28 Fed.Reg. 5540, 5541 (1963) (Emphasis added.) It was pursuant to the above directions of the Commission and the approval of the Seventh Circuit4 that the investigation now under review by us was initiated. The' issues to be decided have remained substantially the same throughout, although the record at one point was reopened and the issues revised to allow consideration of the effect that subsequently added 1967 rates for non-press users would have upon the widespread dissemination of news if applied to the press. Nowhere, however, was it ordered that the reasonableness of the 1967 rates in their general application was to be determined in the proceeding now under review, but rather the proceeding was to remain one of determining the propriety of establishing “a special press rate classification.” A. T. & T. et al„ 11 F.C.C.2d 689, 694 (1968).

With the above-mentioned history as background we can more intelligently discuss the main issues involved in this appeal. The first problem that arises is determining who has the burden of ultimate persuasion in a proceeding of this nature. Must the press parties affirmatively show that the widespread dissemination of news will be impaired or is it only necessary, as they claim, for them to merely come forward with some meager evidence which thereby shifts the burden of persuasion to the carriers? The press parties also argue that, if the burden of ultimate persuasion is to be placed on their shoulders, they have nevertheless borne it successfully.

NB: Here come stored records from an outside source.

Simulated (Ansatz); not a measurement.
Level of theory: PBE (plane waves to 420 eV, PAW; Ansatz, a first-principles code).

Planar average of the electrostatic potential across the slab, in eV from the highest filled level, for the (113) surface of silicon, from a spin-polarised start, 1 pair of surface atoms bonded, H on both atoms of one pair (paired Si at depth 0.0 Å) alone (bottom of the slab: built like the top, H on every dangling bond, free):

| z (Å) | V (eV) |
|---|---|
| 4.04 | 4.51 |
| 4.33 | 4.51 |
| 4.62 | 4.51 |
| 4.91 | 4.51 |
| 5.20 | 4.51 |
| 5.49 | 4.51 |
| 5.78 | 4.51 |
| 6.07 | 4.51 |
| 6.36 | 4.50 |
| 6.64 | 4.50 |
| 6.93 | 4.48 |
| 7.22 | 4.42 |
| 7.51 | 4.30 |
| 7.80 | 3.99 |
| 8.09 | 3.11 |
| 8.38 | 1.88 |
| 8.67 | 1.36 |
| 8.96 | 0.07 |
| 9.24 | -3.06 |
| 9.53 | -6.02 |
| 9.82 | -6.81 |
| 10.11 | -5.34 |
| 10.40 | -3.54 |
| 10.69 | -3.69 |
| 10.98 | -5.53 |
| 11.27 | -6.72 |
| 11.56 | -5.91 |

Petitioners rely on section 204 of the Act, 47 U.S.C. § 204 (1964), as authority for placing the burden of proof upon the carriers. This section provides in pertinent part:

At any hearing involving a charge increased, or sought to be increased, after the organization of the Commission, the burden of proof to show that the increased charge, or proposed increased charge, is just and reasonable shall be upon the carrier * * *.

47 U.S.C. § 204 (1964). Any reliance by petitioners on this section of the Act is warrantless.